Leaders of Asean, China, Japan and South Korea call for closer economic integration

Japanese Prime Minister Shinzo Abe arrives for the 20th Asean Japan Summit in Manila. PHOTO: EPA-EFE
PM Lee Hsien Loong attends a bilateral meeting with South Korean president Moon Jae In. PHOTO: LIANHE ZAOBAO
Asean leaders pose for a group photo during the 20th Asean-China Summit. PHOTO: LIANHE ZAOBAO

MANILA - Amid the rise of protectionism around the world, leaders of South-east Asia's nations and their three key partners in East Asian urged one another to stay the course and press on with economic and regional integration.

They were speaking at the 20th Asean Plus Three Commemorative Summit, a forum comprising the 10 Asean nations and China, Japan and South Korea.

Each leader had a variation on a vision of an East Asian Community, or a East Asian Economic Community, but all had a common theme of working together.

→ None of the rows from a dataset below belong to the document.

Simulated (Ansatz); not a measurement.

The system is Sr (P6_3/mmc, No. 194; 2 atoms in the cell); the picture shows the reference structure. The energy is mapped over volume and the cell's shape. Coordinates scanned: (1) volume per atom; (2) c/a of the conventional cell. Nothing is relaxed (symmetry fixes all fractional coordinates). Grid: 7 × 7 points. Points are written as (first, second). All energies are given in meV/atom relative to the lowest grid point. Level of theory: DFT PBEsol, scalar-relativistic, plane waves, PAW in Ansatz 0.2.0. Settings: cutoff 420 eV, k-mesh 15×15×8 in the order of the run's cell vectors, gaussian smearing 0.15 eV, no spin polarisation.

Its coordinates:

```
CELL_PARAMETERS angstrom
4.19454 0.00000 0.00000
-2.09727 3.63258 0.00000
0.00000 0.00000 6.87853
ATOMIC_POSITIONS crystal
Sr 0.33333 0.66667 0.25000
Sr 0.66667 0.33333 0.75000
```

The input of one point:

Chinese Premier Li Keqiang said in opening remarks: "I hope we through this summit we can build a consensus and send a positive signal that regional integration and advancing the East Asia economic community serves to benefit the people and the countries in the region."

South Korean President Moon Jae In too called for a regional community, saying: "Let us create a vision for the East Asian Community of peace, prosperity and progress that has overcome the complex challenges including protectionist and self-centered approaches to globalisation, ageing and climate change."

Japanese Prime Minister Shinzo Abe called for financial cooperation to strengthen the region's economies, saying: "In the midst of concerns about the rise of protectionism and inward-looking orientation in the world, in order to enhance predictability of the economies of the region, to mitigate vulnerabilities, and to maintain and strengthen the free trade system, the significance of financial cooperation between the Asean Plus Three becomes increasingly greater."

Prime Minister Lee Hsien Loong, addressing fellow leaders at the session, echoed the call for greater financial and economic integration.

He said that as Asean's chairman in 2018, Singapore will do its best to further deepen the grouping's growing ties with all three countries and work towards achieving its long term goal of building an East Asian Community.

He pointed to the potential synergy between Asean's master plan to improve connectivity in its member states, and the East Asian countries' own programmes like China's Belt and Road initiative, Japan's Expanded Partnership for Quality Infrastructure and South Korea's Asean Connectivity Forum.

"I'm glad to see that our region is pressing on with economic integration despite sentiments against globalisation," he said.

He also said it was important to step up efforts to conclude a high-quality and comprehensive Regional Comprehensive Economic Partnership (RCEP) - a 16-nation free trade deal all Asean Plus Three members as well as India, Australia and New Zealand are negotiating.

"This will bring tangible benefits to our businesses and citizens, and show the world that East Asia is confident of our economic future," PM Lee said.

Working together on cruise tourism, digital economy

In his remarks, PM Lee also said cruise tourism is one sector that had the potential to grow.

Tourist flows across East Asia have risen rapidly, he said.

Together, citizens of China, Japan and South Korea made up more than a quarter of tourists who arrived in Asean in 2015, up from just over a fifth a year earlier.

Digital innovations are another area in which countries can work together to take advantage of new technologies, PM Lee added.

China, Japan and South Korea are already world leaders in e-commerce and smart cities, and Asean's digital economy is projected to grow five times to around US$200 billion by 2025.

As Asean chair in 2018, Singapore hopes to build up e-commerce frameworks, cyber capabilities, and create an Asean network of smart cities, said PM Lee.

Regional security key to prosperity

But for all this to happen, South-east Asia and East Asia must continue to work together to maintain regional peace and stability, said PM Lee.

"Regional security is the cornerstone of our growth and development," he said, adding that North Korea's recent provocations pose a severe threat to regional peace, security and stability.

"Any miscalculation can have devastating consequences," he said.

A combination of pressure and dialogue among all stakeholders is needed for progress on this delicate situation, he added.